If the debit side is larger, the balancing figure is deficit on the credit side.
A Complete Mini Example
Let us prepare a small Income and Expenditure Account from the following information.
Receipts and payments during the year:
| Receipts | Amount | Payments | Amount |
|---|---|---|---|
| Opening cash balance | 10,000 | Salaries | 55,000 |
| Subscriptions | 90,000 | Rent | 18,000 |
| Interest on investments | 8,000 | Stationery | 12,000 |
| Sale of old newspapers | 2,000 | Purchase of furniture | 25,000 |
| Donation for building fund | 30,000 | Repairs | 6,000 |
| Closing cash balance | 24,000 |
Additional information:
- Subscriptions outstanding at the beginning: Rs. 6,000.
- Subscriptions outstanding at the end: Rs. 9,000.
- Subscriptions received in advance at the end: Rs. 4,000.
- Salaries outstanding at the beginning: Rs. 3,000.
- Salaries outstanding at the end: Rs. 5,000.
- Stationery stock at the beginning: Rs. 1,500.
- Stationery stock at the end: Rs. 2,500.
- Depreciation on furniture: Rs. 2,500.
Now solve it step by step.
Subscription income:
Rs. 90,000 + Rs. 9,000 - Rs. 6,000 - Rs. 4,000 = Rs. 89,000.
Salary expense:
Rs. 55,000 + Rs. 5,000 - Rs. 3,000 = Rs. 57,000.
Stationery consumed:
Rs. 1,500 + Rs. 12,000 - Rs. 2,500 = Rs. 11,000.
Furniture purchased is not an expense. It is an asset.
Donation for building fund is not general income. It goes to the building fund in the Balance Sheet.
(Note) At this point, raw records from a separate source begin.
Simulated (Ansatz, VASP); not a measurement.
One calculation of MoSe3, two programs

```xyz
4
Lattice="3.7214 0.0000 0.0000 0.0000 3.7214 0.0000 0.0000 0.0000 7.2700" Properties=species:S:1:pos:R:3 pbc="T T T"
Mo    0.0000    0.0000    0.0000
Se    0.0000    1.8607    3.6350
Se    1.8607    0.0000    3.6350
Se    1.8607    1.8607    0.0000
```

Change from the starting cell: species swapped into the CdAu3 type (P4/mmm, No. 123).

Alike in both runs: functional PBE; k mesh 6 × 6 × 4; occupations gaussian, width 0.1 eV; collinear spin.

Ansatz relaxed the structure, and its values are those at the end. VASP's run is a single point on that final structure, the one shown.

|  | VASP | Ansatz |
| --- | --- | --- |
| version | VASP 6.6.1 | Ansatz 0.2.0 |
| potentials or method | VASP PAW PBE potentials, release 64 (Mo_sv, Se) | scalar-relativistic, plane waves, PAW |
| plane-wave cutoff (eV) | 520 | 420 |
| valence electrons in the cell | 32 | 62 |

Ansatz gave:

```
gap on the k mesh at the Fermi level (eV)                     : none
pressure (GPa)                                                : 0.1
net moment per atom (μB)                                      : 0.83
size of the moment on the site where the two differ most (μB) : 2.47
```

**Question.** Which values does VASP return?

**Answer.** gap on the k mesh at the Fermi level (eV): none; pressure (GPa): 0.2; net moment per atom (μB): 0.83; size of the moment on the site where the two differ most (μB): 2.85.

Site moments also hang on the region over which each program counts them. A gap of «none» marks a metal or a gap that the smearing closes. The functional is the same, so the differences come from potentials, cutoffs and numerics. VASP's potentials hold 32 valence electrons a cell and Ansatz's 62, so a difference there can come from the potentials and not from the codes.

Now the Income and Expenditure Account will be:
| Expenditure | Amount | Income | Amount |
|---|---|---|---|
| Salaries | 57,000 | Subscriptions | 89,000 |
| Rent | 18,000 | Interest on investments | 8,000 |
| Stationery consumed | 11,000 | Sale of old newspapers | 2,000 |
| Repairs | 6,000 | ||
| Depreciation on furniture | 2,500 | ||
| Surplus | 4,500 | ||
| Total | 99,000 | Total | 99,000 |
The surplus for the year is Rs. 4,500.
Notice what did not appear in the Income and Expenditure Account:
- Opening cash balance.
- Closing cash balance.
- Purchase of furniture.
- Donation for building fund.
These items are important, but they are not revenue income or revenue expense of the current year.
A Simple Working Order for Exam Questions
When you get a full question, do not start writing the final account immediately.
Use this order:
- Read the Receipts and Payments Account once without writing anything.
- Mark revenue income items.
- Mark revenue expense items.
- Circle capital items for the Balance Sheet.
- Read additional information slowly.
- Adjust subscriptions.
- Adjust expenses for outstanding and prepaid amounts.
- Calculate consumables like stationery used.
- Add depreciation and other non-cash expenses.
- Prepare the Income and Expenditure Account.
- Balance it to find surplus or deficit.
This order keeps the answer clean.
In this chapter, neat working notes are not extra work. They are the safest way to reach the correct answer.
Common Mistakes to Avoid
The most common mistake is copying all receipts to the credit side and all payments to the debit side.
That is wrong because the Receipts and Payments Account contains capital items, old year items, next year items, and cash balances.
Another common mistake is showing opening cash and closing cash in the Income and Expenditure Account. These balances belong to the Receipts and Payments Account and the Balance Sheet, not to the Income and Expenditure Account.
Students also forget depreciation because it is not a cash payment. But the Income and Expenditure Account is prepared on accrual basis, so depreciation must be included if given.
Subscription adjustment is another major area of confusion. Remember that the question is not asking, “How much subscription cash came in?” It is asking, “How much subscription income belongs to this year?”
This small habit improves accuracy quickly.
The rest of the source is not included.